A thing or two about vanity metrics

Source: The FoodGroup

Vanity metrics mean or measure nothing. Well, except to stoke ego of those reporting these vain metrics or used to hide a problem.

Whilst saying your company moved goods worth US$ 6Billion in the first quarter of 2020, sounds good to the ears, it really doesn’t say much.  Except, if your shareholders have invested in ‘goods movement ‘ and not in a logistics business.

Saying how much you made from moving that volume of goods is perhaps the real metric you should report. And you will agree that that is perhaps the most of interest to your investors and to your bottomline.

In addition to stating your total sales, your investors and other stakeholders, will be more likely than not be interested in knowing the cost of moving the those goods (ypur cost of sale), total revenue (sales), and total earnings before interests (if you took a loan to finance any part of the sale or your operation), taxes, depreciation and amortisation (EBITDA). An interesting to have metric is also average revenue per transaction – knowing this sheds some light on how much output you get from your company’s effort on average.

Perhaps the only use of the metric ‘volume of goods moved’ is to illustrate how efficient your operation is,  and to “pepper” your competition if your size is significantly higher than industry average.  But that is where the relevance and usefulness of the ‘volume of goods moved’ as with all vanity metrics ends. Vanity metrics on their own mean  NOTHING.

Your stakeholders and even you should be interested in knowing how your business performed against the industry you operate in.  Some of the key questions you want your metrics to answer includes but are not limited to:

  • are you spending more money per kilogram of goods moved?
  • are you returning more or less for every cent in investor equity as your peers in the industry (return on equity – ROE), are you maximising or not the assets deployed (asset turnover ratio) and
  • of course the investor will calculate the the price of their equity in your business and compare this to your earnings (PE ratio).

All of these done continuously helps the investor and you hold yourself and the business you run accountable – you will spot issues preventing eficiencies and look for opportunities to optimise.

Having said that, what one metric really tells you how you business is doing? you should find and track that.

And on another note, what vanity numbers are you taking joy in? You should find that/those and stop wasting your time tracking them.

For me, running a facebook promotion (an operation and not really a business) I needed to get 50 people to fill a form.  Facebook reported after three or four days of the promotion that we reached 13K people, we have had 138 engagements (likes, shares, comments and link clicks).

But guess what, we had zero form completions.

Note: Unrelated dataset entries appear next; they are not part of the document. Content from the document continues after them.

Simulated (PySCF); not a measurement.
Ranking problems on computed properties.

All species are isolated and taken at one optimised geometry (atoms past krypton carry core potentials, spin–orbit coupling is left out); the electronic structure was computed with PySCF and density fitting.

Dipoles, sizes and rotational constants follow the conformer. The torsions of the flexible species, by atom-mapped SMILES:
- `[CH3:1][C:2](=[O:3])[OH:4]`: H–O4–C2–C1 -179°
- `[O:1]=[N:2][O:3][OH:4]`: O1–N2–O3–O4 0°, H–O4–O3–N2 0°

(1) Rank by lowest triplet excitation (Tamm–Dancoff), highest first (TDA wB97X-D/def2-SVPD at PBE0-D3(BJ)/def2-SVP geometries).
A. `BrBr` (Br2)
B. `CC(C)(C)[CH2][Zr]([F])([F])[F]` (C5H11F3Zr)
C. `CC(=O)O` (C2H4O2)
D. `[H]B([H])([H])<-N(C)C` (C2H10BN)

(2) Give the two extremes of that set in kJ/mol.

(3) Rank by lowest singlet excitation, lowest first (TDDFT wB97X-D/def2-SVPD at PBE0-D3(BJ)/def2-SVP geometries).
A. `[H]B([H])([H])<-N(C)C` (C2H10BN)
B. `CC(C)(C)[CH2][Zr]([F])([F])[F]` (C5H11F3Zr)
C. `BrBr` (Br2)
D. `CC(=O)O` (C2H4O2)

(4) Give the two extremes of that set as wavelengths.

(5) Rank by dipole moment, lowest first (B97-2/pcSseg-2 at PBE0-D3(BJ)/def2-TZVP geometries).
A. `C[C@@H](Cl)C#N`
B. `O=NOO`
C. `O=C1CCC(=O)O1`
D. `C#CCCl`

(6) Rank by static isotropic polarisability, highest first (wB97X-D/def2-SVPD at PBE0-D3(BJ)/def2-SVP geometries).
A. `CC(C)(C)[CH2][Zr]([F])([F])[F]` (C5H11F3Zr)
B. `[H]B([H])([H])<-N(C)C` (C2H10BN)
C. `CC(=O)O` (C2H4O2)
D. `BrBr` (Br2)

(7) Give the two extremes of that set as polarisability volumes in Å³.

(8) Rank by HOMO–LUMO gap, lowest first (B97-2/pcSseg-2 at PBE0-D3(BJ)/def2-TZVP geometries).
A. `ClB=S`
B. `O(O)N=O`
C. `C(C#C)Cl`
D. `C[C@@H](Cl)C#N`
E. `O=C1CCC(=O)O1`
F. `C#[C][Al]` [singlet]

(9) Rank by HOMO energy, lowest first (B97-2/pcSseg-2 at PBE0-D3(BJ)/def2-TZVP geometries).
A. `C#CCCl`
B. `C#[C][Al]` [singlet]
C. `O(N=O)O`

Figure 1 – Snap report of an ongoing facebook promotion

I’d be right to tout those numbers, and hide the fact that I haven’t achieved the goals I set out to achieve.  But guess what, that is not good enough, and I have had the promotion paused, whilst I investigate if the non form completion can be fixed in other ways. Yes, that is what an executive should do when the numbers indicate a problem. S/he shouldn’t tout the seemingly positive but meaningless number as ‘volume of goods moved’, except that executive is a truck – the truck that moved those goods.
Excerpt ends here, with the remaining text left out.